Show/Hide Toolbars

WordSmith Tools Manual

Navigation: Utility Programs > File Utilities

tags

Scroll Prev Top Next More

Mis-matched tags problem

 

well-formed text is like this:

<introduction>blah blah blah</introduction>

<body>blah blah blah</body>

<conclusion>blah blah blah</conclusion>

 

ill-formed text might be like this:

<introduction>blah blah blah</introduction>

<body>blah blah blah

<conclusion>blah blah blah</conclusion>

 

The body section of the text has no explicit end. Imagine for a corpus of text files you wanted to process Only Part of Text, specifying that you want both the introduction and the body, avoiding the conclusion of each. If you specified that you wanted from <introduction> to </body> something would go wrong, such as the ill-formed case getting missed completely or running on to include the conclusion.

 

Solution

 

tag_mismatch_fixing

This procedure will examine all suitable text files and check whether every start has a corresponding end. Here we are checking from <text> to </text>.

If a section is found where there is

<text> blah blah blah

<text> blah blah blah

</text>

the procedure will notice that the first <text> section hasn't finished before a second one starts. It will create a text file showing all the contexts where there were mismatches.

 

Fix automatically?

If fix automatically is checked the procedure will insert </text> just before the second <text>.

<text> blah blah blah

</text><text> blah blah blah

</text>

Any original text files with mismatched sections will then be fixed and saved with a .fixed file extension.

 

Note that this may or may not be exactly what you want. Imagine <body> sections always follow an <introduction>.
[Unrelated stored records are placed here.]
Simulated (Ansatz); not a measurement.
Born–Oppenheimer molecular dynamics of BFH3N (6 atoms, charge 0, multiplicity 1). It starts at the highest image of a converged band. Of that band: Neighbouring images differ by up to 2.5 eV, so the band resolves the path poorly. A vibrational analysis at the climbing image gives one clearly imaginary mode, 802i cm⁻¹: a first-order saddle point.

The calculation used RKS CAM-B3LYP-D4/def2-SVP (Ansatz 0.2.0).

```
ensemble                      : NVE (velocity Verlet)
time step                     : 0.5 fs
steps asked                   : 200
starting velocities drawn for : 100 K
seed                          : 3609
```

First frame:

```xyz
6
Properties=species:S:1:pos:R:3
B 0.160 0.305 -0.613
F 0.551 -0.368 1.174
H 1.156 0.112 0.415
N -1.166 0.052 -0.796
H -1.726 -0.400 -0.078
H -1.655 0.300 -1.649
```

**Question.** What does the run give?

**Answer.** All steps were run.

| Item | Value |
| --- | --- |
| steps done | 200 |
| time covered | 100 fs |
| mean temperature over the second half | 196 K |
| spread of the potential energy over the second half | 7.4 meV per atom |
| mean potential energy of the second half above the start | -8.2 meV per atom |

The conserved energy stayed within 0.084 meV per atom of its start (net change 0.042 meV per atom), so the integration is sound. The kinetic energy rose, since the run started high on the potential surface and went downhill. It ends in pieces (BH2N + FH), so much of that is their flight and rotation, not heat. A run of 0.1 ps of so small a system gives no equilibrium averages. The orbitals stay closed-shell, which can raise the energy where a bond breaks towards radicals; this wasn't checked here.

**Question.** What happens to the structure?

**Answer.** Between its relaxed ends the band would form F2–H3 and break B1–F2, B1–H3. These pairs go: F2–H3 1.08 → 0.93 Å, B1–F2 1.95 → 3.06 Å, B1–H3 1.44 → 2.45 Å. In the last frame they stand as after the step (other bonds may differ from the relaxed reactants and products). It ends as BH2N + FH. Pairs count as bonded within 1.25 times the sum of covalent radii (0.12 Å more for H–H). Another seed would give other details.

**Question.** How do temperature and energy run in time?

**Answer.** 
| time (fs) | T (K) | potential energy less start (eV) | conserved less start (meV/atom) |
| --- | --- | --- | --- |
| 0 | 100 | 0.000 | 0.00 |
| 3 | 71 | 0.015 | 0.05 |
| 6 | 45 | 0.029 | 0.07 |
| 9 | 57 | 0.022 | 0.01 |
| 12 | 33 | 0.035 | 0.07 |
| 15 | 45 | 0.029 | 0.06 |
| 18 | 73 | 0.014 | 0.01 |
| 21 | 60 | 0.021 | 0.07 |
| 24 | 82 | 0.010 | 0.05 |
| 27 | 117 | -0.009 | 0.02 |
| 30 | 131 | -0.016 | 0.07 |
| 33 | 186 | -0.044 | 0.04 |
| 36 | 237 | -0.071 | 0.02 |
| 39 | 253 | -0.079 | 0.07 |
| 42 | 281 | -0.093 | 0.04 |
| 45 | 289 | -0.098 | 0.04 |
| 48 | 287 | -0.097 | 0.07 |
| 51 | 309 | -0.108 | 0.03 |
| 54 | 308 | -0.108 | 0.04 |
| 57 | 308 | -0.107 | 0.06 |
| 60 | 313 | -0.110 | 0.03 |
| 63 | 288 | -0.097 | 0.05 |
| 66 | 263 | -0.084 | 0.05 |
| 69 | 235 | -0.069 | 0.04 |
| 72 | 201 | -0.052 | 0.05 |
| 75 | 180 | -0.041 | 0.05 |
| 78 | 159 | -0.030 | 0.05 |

<introduction> blah blah blah </introduction>

<body> blah blah blah

<introduction> blah blah blah </introduction>

<body> blah blah blah </body>

 

If you automatically fix this <body> .. </body> text you will get

<introduction> blah blah blah </introduction>

<body> blah blah blah

<introduction> blah blah blah </introduction>

</body><body> blah blah blah </body>

 

because the procedure inserts the end tag just before the second start tag. So you may want not to fix automatically. You can edit each text file manually because the saved mismatches.txt will show you the contexts where there were mismatches.